WendyLBelcher commented 4 years ago

I'm testing. I imported the Manuscripts sheet. The heads in that sheet have two matching problems. Here is a screenshot. First, Total Stories in the second row is the correct wording of the head, but it should appear under what is called Number of Stories in the first row. Second, the Note column in the second row should appear in the Manuscripts sheet. Every sheet should have a Note field. Screenshot testing Feb 19 2020

WendyLBelcher commented 4 years ago

I imported the Story Instance sheet. One head doesn't match, and the wording in a few cases is off. First, Order of Miracle in the first row should be worded as it is in the second row: Miracle Number. Second, Macomber incipit in the second row should appear in the first row, and Note in the second row should appear in the first row. Third, Print Versions in the first row should be deleted; it appears on the Canonical Story sheet (where it should be). Screenshot testing Feb 19 2020 Story

WendyLBelcher commented 4 years ago

I imported the Canonical Story Instance sheet. We need the Incipit and Incipt Source from the first row, and the English Translation | Print Version | Notes of the second row. Screenshot testing Feb 19 2020 canonical

WendyLBelcher commented 4 years ago

I did not do steps 12-15, as I assumed we needed to correct the matching. One concern I have is that I corrected the heads based on my memory of what should happen. I should really go and check the meeting logs for decisions on them.

rlskoeser commented 4 years ago

I did notice that the header on the manuscripts sheet was duplicated when I ran set up all sheets — is that expected behavior, and a result of our choice to keep things simple? I think I'm ok with it, it doesn't seem like a step we will do a lot and deleting the extra row doesn't seem like a big problem, but I was curious.

I'll run through this again when I have revised CSV data and hand off for Wendy to do a final review. (I'll leave the duplicate header)

rlskoeser commented 4 years ago

@thatbudakguy should a simplified version of these setup notes be added to the readme?

thatbudakguy commented 4 years ago

@rlskoeser it's a good question. my instinct is that they sort of apply directly enough to the project data that they aren't really instructions for setting up "local dev", and so don't need to be in the README. we could maybe add a note that, once you create a spreadsheet, you could proceed to import data and then run some of these functions.

thatbudakguy commented 4 years ago

maybe they're more like DEPLOYNOTES?

rlskoeser commented 4 years ago

@thatbudakguy I like that idea — that way we can document the process for converting the macomber text file to csv and setting up the initial google sheets doc with validation.

rlskoeser commented 4 years ago

@thatbudakguy I think the longitude validation rule got lost in the refactor — it's defined, but I don't see it being applied anywhere.

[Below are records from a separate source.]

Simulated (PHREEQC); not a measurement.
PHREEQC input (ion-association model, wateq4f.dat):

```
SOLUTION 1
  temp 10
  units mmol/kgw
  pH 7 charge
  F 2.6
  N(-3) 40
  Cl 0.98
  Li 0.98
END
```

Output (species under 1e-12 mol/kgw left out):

Other than that, I think the functionality for setting up the sheets and applying validation is working well and I'm willing to sign off once the missing validation is fixed (unless you want to make the case for folding that into other data model changes).

thatbudakguy commented 4 years ago

@rlskoeser just confirmed that this was the case. I've re-added the application line.

rlskoeser commented 4 years ago

Applying validation via the new menu is working well. The problem I had with not being prompted to sign seems to have been a transitory outage yesterday, it's working fine today.